Accessible web design brings more people to your website and helps to keep them there.
Getting started with accessible design and development can feel daunting, but working on accessibility will pay dividends as that bigger potential audience drives more engagement and conversion.
When first considering accessibility, we often think about long-term issues such as blindness or deafness and perhaps mobility issues that make using a mouse or trackpad impossible.
These are, of course, important considerations, but there are wider benefits, too.
Websites that are designed to be accessible will work well not just for users with long-term issues but also for those with shorter-term problems.
A more accessible website will be much easier for someone with a broken wrist or who has forgotten their glasses.
Clear layout and structure can help visitors who are not fluent in a site's main language.
The accessible aspects of a website may be distinct but should aim to provide a comparable experience.
There can be SEO advantages, too.
Indices will tend to favour accessible pages. Websites that are coherently structured and use high-quality tagging and other supporting information will benefit from that.
Search engine optimisation (SEO) is another aspect of increasing your audience and engagement.

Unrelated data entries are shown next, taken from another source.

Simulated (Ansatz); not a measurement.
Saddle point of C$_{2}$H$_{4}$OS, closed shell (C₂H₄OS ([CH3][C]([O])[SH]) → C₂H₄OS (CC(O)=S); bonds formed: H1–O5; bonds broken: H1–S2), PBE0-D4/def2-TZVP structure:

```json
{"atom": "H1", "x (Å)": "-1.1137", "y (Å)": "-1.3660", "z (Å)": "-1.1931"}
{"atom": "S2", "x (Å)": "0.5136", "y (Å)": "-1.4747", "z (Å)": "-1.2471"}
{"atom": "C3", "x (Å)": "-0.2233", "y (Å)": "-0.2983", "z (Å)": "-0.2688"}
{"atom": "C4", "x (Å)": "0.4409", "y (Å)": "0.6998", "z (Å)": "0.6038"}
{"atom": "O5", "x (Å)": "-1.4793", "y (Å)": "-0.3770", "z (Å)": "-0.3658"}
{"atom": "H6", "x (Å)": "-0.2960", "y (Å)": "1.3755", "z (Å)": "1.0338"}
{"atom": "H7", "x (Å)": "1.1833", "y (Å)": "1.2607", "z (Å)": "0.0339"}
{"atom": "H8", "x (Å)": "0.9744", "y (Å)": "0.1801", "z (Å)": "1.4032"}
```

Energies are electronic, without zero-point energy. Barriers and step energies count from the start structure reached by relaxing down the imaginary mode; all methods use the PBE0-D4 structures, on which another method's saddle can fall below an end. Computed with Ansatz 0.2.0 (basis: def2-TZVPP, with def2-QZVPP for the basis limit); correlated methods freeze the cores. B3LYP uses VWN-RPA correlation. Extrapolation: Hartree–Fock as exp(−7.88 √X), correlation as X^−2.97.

Before looking at the specifics of text, it's important to consider the broad principles of accessible design.
The POUR approach recommends that websites be:
This is a good framework for approaching accessibility in general and accessible text in particular.
Perception might mean providing subtitles for video or transcripts for audio.
Operability could mean supporting interactions that don't require a mouse click or a tap, but it also has implications for underlying page structures.
To be understandable, a website should have things like a coherent structure and a clear layout.
A robust site will remain accessible across different screen sizes and orientations, operating systems, and browsers, and will work with a range of assistive technologies like screen readers.
Technologies like ARIA and modern HTML help implement accessible design and development principles.
Many popular JavaScript frameworks also incorporate accessibility supports.
A good basis for assessing the accessibility of a site is the Web Content Accessibility Guidelines (WCAG).
Getting these broader foundations of accessibility sets the groundwork for a more specific focus on elements like text.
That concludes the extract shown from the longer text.